Slight Decline Year-on-Year to $22.7 Billion, Still A Bright Spot in Media Industry

The Interactive Advertising Bureau (IAB) and PricewaterhouseCoopers LLP (PwC) today released the IAB Internet Advertising Revenue Report for the full year 2009. Though U.S. Internet advertising revenues, at $22.7 billion for the year, showed a 3.4% decline from 2008, there are signs of an emergent recovery in the industry. The fourth quarter of 2009 hit a record quarterly high of $6.3 billion, a 2.6% increase year-over-year and a 14% increase over the third quarter of 2009.

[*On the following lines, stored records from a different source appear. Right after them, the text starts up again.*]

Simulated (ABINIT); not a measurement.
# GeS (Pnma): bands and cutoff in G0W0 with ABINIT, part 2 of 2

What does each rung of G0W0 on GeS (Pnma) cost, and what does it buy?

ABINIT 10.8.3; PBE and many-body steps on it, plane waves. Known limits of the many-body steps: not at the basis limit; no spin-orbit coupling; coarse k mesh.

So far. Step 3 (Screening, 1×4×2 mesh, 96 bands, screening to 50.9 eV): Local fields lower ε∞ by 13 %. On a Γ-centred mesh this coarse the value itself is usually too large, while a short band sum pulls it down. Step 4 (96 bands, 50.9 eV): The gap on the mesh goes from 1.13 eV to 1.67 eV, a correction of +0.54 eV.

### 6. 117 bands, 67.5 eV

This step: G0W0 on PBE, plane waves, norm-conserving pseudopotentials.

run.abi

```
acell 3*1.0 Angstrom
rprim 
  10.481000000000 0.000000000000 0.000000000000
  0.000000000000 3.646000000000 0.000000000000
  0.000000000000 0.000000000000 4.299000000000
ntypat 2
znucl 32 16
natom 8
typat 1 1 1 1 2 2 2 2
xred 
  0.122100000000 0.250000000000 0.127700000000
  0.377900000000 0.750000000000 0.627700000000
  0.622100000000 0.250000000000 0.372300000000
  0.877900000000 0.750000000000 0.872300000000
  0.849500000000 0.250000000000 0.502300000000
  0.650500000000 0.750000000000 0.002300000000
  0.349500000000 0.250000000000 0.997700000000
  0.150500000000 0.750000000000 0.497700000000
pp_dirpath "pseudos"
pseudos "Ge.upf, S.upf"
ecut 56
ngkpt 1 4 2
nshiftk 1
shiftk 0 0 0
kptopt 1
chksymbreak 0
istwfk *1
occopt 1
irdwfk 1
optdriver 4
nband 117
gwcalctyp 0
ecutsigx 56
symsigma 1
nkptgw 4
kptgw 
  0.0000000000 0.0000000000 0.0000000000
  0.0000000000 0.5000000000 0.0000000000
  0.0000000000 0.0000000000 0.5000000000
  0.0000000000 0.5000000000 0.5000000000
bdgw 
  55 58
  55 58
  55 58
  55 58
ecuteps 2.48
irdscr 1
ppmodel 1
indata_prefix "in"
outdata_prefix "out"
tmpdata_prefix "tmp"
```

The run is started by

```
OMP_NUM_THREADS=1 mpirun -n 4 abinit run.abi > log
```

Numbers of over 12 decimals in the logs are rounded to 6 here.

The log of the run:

Highlights of the report include:

  • Search and display-related advertising continue to represent the largest percentages of overall interactive advertising spend. Search revenues, comprising 47% of the total, amounted to nearly $10.7 billion for 2009, up slightly from 2008.
  • Display-related advertising—which includes display ads, rich media, digital video and sponsorship—totaled nearly $8 billion in 2009, showing an increase of 4% from 2008.
  • One component of display-related advertising, digital video, continues to experience robust growth, with an almost 39% increase from 2008 to 2009.
  • These latest revenue figures underscore the significant share shift taking place from traditional media to digital. Based on industry data from PwC from 2005 to 2009 in five key U.S. ad-supported media (television, radio, newspapers, consumers magazines and Internet), the Internet’s share of combined ad revenue grew from 8% to 17%.